| Does any of us take the time these days
to really look at our children? I mean really look. Do we
see trust and unquestioning love in their eyes or do we see a hesitation
to take a chance of being put off or ignored in the midst of Mommy
and Daddy's busy day ? So much depends on that trust. So much of their
future lives will be predicated on those early impressions and feelings.
It is an awesome responsibility we assume from the moment we made the decision
to bring them into this world and if we fail to honour that profound responsibility
nothing else we do in life will compensate for our failure. Life does not
give second chances for correcting parenting omissions. We have one chance
to get it right and if we do not recognize that fact not only our children,
but we, and society as a whole, are the losers.

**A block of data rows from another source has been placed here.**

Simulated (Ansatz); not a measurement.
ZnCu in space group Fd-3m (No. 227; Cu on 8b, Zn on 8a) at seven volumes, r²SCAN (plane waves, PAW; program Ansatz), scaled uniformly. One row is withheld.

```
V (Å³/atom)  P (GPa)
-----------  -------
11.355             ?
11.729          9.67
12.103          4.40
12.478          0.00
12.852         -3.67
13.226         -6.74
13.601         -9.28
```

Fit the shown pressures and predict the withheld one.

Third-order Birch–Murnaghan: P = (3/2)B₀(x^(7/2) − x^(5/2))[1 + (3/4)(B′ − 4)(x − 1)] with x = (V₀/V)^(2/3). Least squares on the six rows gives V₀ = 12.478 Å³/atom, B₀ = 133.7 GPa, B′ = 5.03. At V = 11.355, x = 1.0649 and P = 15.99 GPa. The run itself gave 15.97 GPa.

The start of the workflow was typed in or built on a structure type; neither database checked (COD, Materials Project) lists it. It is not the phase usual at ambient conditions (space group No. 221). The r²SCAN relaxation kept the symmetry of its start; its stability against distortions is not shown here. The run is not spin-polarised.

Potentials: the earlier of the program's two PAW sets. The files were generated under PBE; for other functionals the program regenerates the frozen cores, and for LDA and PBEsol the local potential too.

The most vulnerable among us are those
only just beginning the journey, and those approaching the final decades
of that amazing journey. Too often we fail both. It has not always been
so. There was a time in our history when family values actually were
as important as they are now touted to be. The difference being the definition
of those values has eroded through time to an alarming degree. It is to
our shame that we have lost the ability to discern the difference.
What kind of world have we created
when it is accepted that children and the elderly are so often
an inconvenience in our busy lives ? Certainly we love them, and
we do recognize that they need us, but we have so much to worry about that
we simply don't have the time to do more than the bare minimum to assure
that they are aware of that fact.
When do we find the courage to actually
look into the eyes of our children and recognize the disillusionment
so apparent there which our words or our actions have caused ? Children
do not yet know how to express themselves well but their eyes speak volumes
to those who will actually see and understand.
A child is not born with a lack of
trust or with a heart filled with disappointment . That, we teach them.
They watch, they learn, they begin to understand, and as they do
they face very early in life the fact that Mommy and Daddy sometimes make
really bad mistakes. They are not old enough yet to know that all humans
make mistakes. That no one is perfect. They only know what they observe
and how they feel. And those feelings confuse them because they do love
Mommy and Daddy so very much and they depend on them for their very survival.
If Mommy and Daddy say it's so it just has to be true. And so we transfer
to those innocent, fragile psyches every single prejudice or attitude which
has mandated our lives. And the untouched, precious innocence of childhood
begins the process of learning that the world is filled with bad
people who, because they are different than we are, must be considered
an enemy. And so, the cycle continues.
Why do we not learn even now that
only when we truly act and think as our faith teaches us will we ever find
that elusive peace we all hope for so fervently. Harbouring prejudice and
ill will against those we see as different only widens the chasm which
dictates the attitudes of all of us. To transfer those attitudes to our
children is to guarantee the perpetuation of the misunderstanding and mistrust
so prevalent today ... and to increase the dangers they will face in years
to come.
Of course they must learn caution
and to assess carefully where they place their trust but they should not
be handicapped by our shortcomings. Have we learned nothing ? Only when
we reach out with open minds will there be any chance at all that world
conditions will change.
And our omissions and mistakes don't stop
with our children. We look upon our elders as all knowing when we are youngsters.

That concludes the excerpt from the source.